The housing sector has provided an unprecedented degree of support to the U.S. economy during the past year, but things are about to change. The very success of housing will soon provoke a slowdown, and a rising interest rate structure will seal the deal.
The housing sector obviously has feasted on the low and falling long-term interest rates of recent years and the Fed’s hikes in short-term rates after mid-2004 did little damage to the adjustable-rate mortgage market as most lenders discounted initial rates on ARMs and many issued highly aggressive forms of ARMs -- the “exotic” types that concern Fed Chairman Greenspan. These types of loans fueled speculative purchases of single-family homes and condo units, and those purchases helped fuel the double-digit increases in home prices recorded in recent times.

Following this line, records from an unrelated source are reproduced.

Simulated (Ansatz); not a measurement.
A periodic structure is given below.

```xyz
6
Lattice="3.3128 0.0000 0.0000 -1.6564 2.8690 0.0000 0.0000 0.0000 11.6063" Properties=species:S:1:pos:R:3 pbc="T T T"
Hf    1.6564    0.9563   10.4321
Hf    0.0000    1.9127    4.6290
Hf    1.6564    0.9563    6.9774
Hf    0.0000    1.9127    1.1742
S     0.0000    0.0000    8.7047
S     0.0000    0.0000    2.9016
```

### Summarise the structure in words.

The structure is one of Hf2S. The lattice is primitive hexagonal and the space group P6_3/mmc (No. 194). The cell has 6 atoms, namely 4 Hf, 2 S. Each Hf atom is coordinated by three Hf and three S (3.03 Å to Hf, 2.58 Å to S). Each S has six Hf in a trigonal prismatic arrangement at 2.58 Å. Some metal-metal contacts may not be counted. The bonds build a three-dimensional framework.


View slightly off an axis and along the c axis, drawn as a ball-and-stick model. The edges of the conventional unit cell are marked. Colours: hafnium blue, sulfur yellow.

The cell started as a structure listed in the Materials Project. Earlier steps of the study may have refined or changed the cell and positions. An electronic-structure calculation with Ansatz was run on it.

Our housing forecast depicts a changing balance in the markets, largely because of affordability problems caused by the accumulation of large price increases as well by evolving conditions in housing finance. We believe that home sales and housing starts have been toying with cyclical highs in recent months and that a fade in market activity is about to develop. The forecast shows modest declines in housing production in both 2006 and 2007, despite rebuilding activity in the wake of Katrina and Rita.
It seems clear that recent housing production and recent rates of house price appreciation have been unsustainable, and the production level we’re forecasting for 2007 is back within the long-term forecast range we’ve established for this decade. That range is based on estimates of demographics, net replacements and vacancies (including second homes) -- the trend factors that eventually win out.